Open boneanxs opened 3 years ago
If i read correctly, the question is whether we should additionally have
client.shutdown();
in io.trino.plugin.hive.metastore.thrift.ThriftHiveMetastoreClient#close
.
Do you know what this would can change in practice for the metastore side? The connection is going to be closed anyway.
Yeah, I think we should call client.shutdown() explicitly in presto side. After client side call shutdown, HMS will shutdown rawStore(which remove PersistenceManager from PersistenceManagerFactory's cache), remove threadlocal variables.
You can find relate codes here: HMSHandler.java#L991, HMSHandler.java#L181
If we don't call shutdown, after HMSHandler is released, as PersistenceManager is not removed from cache, it would never be garbage collected, which could cause memory leak from HMS side(If the hive version is lower than 2.1). You can find a similar issue HIVE-14187(Client side not call MetaStoreClient#close, which calls shutdown to remove all cache)
Thanks for the pointers.
Seems we can call client.shutdown()
and we should ignore (probably logging) any errors resulting from it.
Is it possible that the call blocks though, or takes long? Especially for HMS >= 2.1, which doesn't need the call?
Thank you for raising your concerns.
After check the HMS codes, I don't think it could block the call, also, spark will always call shutdown when it disconnects with HMS.
I think there could be another issue we should take into consideration. We upgrade HMS version to 3.1 in our production environment, and found presto become slower when build connection with HMS. After traced some methods, it showed that HMS need to initialize rawStore when new connections coming(as lower version of HMS will not auto close rawStore, neither from presto side, so the rawStore could be cached into threadLocal and be reused).

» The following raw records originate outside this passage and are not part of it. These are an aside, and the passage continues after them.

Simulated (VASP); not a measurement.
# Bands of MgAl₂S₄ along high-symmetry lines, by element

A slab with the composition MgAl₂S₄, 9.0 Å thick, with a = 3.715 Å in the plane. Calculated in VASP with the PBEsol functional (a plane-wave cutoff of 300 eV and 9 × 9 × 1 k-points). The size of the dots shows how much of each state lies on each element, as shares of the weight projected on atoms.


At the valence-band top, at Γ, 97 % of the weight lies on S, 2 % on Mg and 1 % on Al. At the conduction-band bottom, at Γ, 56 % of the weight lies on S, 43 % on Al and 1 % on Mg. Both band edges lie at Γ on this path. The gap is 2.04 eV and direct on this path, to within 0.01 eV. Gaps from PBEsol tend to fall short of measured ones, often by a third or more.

Anyway, I think we should call client.shutdown from presto side first, and for the performance issue above, we can construct a connection pool with HMS from presto side, or raise a ticket for Hive, let them fix it.
I think there could be another issue we should take into consideration. We upgrade HMS version to 3.1 in our production environment, and found presto become slower when build connection with HMS. After traced some methods, it showed that HMS need to initialize rawStore when new connections coming(as lower version of HMS will not auto close rawStore, neither from presto side, so the rawStore could be cached into threadLocal and be reused).
cc @kokosing @electrum
@kokosing @electrum gentle ping...
We have a abstract layer, ThriftHiveMetastoreClient to wrap hive metastore client, but it seems not close hive metastore client correctly. In HiveMetaStoreClient, it first call shutdown to clean rawStore and some other threadlocal configures. can see here: https://github.com/apache/hive/blob/817ff27e96ecfce6c70c5850830e55a6e6f37da6/standalone-metastore/metastore-common/src/main/java/org/apache/hadoop/hive/metastore/HiveMetaStoreClient.java#L824 but we only call transport.close() to close port
can see: https://github.com/trinodb/trino/blob/fd878a6a71cb485acae9be4dbbb20c29147427a9/plugin/trino-hive/src/main/java/io/trino/plugin/hive/metastore/thrift/ThriftHiveMetastoreClient.java#L107
Are there any other concerns we close client like this, or might just a mistake?